In large-scale ML training, shuffling datasets with over 1 billion data points (e.g., LAION-5B) is common. Typical methods like `np.random.shuffle` on an indices array, `df.sample(frac=1)` on the entire dataset, or using the online Fisher-Yates have significant drawbacks:
1. np.random.shuffle is actually kind of slow when you have > 1B data. It takes away your precious time to "can I enter my training loop to see if things work".

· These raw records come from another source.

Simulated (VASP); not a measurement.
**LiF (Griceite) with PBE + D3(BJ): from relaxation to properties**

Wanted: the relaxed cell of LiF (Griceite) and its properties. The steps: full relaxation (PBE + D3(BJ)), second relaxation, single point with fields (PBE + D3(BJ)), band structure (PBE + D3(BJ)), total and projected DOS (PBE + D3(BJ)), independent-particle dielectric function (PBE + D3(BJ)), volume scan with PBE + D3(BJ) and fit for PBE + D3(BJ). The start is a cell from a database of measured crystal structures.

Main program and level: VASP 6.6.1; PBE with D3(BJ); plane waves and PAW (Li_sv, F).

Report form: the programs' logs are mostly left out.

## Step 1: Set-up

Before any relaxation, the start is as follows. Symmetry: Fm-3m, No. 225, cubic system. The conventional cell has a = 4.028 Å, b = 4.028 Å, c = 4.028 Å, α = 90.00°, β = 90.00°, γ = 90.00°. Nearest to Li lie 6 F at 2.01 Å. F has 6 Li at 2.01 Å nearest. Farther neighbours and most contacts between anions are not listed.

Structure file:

2. They take O(n) extra memory
I want to show a cool trick that should be more popular among large-scale ML practitioners - use a cheap symmetric cipher (a "pseudo-random permutation") to generate a permutation of [0, 1, 2, ..., n - 1] on the fly. This approach allows you to obtain a permutation of [0..n] using O(1) space and time (no need to store an extra shuffled version of the array), with a seed of your choice. You can randomly index in O(1) time, and the permutation can be generated instantly for any data scale, effectively functioning like np.random.shuffle but instantly.
The only tradeoff is a slight degradation in shuffling quality, but this is typically irrelevant for ML training purposes.
Using a Feistel cipher for fast shuffling is not a new concept and can be implemented in various languages. This Show HN submission `smallperm` is notable because
1. It is a library for Python, the de facto language for ML
2. It is backed by Rust, and efficiently engineered (iterating through the permutation is 2x-3x slower than iterating through an `np.arange`, which is to say magnitudes faster than pure Python implementations)
3. During testing, this library has higher-quality shuffle than some other cipher-based libraries in statistical tests
In the end, I am also here to shout that one does not always need np.random.shuffle for your billion-scale data ;). Maybe three minutes of `np.random.shuffle` on each start-up is not that long, but we can often shuffle in 0 seconds.